Z80 Telescope Controller (was Homebrew newsgroups / forums?)

Allison ajp166 at bellatlantic.net
Thu Oct 27 06:53:31 CDT 2005


>
>Subject: Z80 Telescope Controller (was Homebrew newsgroups / forums?)
>   From: gtulloch at shaw.ca
>   Date: Wed, 26 Oct 2005 23:36:51 -0500
>     To: "General Discussion: On-Topic and Off-Topic Posts" <cctalk at classiccmp.org>
>
>Well, ok, in that case ...
>
>I'm building a Z80 based microcontroller as a telescope controller, to 
>run a few stepper motors, calculate and correct for periodic errors as 
>well as XYZ errors in the mount. The driver circuit is done 
>(http://www.bbastrodesigns.com/cot/steppercircuit.html), and 
>currently runs off a DOS app which uses the parallel port to pulse 
>the motor windings. However, I prefer not to use a dedicated
>DOS PC so I'd like to put a Z80 in front of the driver with an RC 
>circuit connected to the NMI so I know how long the duration between 
>interrupts is and can thus calc the steps required to track. For historic
>reasons the code will be written in FORTH - a PC connected via serial
>will do all the heavy lifting as far as telling the Z80 where to point 
>and how. Comments on the veracity of this architecture welcome!

RC circuits drift with temerature and voltage, not an accurate source of
time or position information.  A better whay uses a timer chip like the 
Z80 CTC or 8253.  Though a PIC or other micro(8048, 8051) usually has a 
timer counter on board.

Generally speaking using a micro as a morot controller is commmonplace.
The real trick is being able to start at a calibrated point and return
back to it (resetability) as well as move to any point with accuracy.
So beside the mechanical problem of movement there are the issues of
knowing where you are or at least where the start point is.
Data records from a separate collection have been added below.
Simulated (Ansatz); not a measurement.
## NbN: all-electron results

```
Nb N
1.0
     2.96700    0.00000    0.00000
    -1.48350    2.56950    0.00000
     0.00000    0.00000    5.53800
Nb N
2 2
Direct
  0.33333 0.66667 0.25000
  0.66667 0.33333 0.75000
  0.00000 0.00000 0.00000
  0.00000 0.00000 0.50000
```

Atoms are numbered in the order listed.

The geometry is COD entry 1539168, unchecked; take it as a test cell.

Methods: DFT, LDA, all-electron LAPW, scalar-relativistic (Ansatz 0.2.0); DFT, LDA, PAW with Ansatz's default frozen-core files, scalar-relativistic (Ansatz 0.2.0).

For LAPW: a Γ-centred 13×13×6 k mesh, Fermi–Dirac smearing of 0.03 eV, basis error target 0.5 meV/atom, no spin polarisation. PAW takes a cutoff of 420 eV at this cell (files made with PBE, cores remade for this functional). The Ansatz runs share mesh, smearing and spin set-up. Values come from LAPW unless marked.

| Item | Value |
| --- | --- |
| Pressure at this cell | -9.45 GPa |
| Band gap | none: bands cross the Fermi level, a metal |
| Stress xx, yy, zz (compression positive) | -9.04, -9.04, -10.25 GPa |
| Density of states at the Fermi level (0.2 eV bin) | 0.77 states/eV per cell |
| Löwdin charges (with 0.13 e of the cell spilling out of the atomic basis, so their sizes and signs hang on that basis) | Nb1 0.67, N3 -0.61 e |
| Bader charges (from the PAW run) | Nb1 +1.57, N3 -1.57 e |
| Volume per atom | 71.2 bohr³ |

>I have a few questions I'm hoping someone can answer for me, starting 
>with the following: I have a Z80A and a 4 mhz TTL clock 
>oscillator - I'm wondering if it would be ok to connect the clock 
>directly to the CPU or is it wise to connect it via a parallel or 
>serial resonant oscillator circuit like those described here:

Yes, you can if CMOS, if not then add a 330 ohm pullup resistor.
The Z80 requires a clock that swings closer to ground and Vcc
than all the other pins.

>http://www.z80.info/uexosc.htm
>
>Why be so elaborate? The data sheets for the oscillator doesn't say 
>"Make sure you connect via a parallel or serial resonent oscillator 
>circuit!" 

Because most digital hackers would not know what it is maybe?
A parallel or series resonant osc refers to the whay the crystal is 
connected in and used.  The inportant thing is to meet the rise and fall
times as well as the logic high and low voltages that the Z80 requires.
and that wasn't addressed well there.

>Thanks for any light you can shed on this, Google hasn't been helpful.
>I have references that do it both ways without explanation so I'm 
>confused!

If google isn't helpful then you asked the wrong question.  There is literally 
mountains of z80 information out there.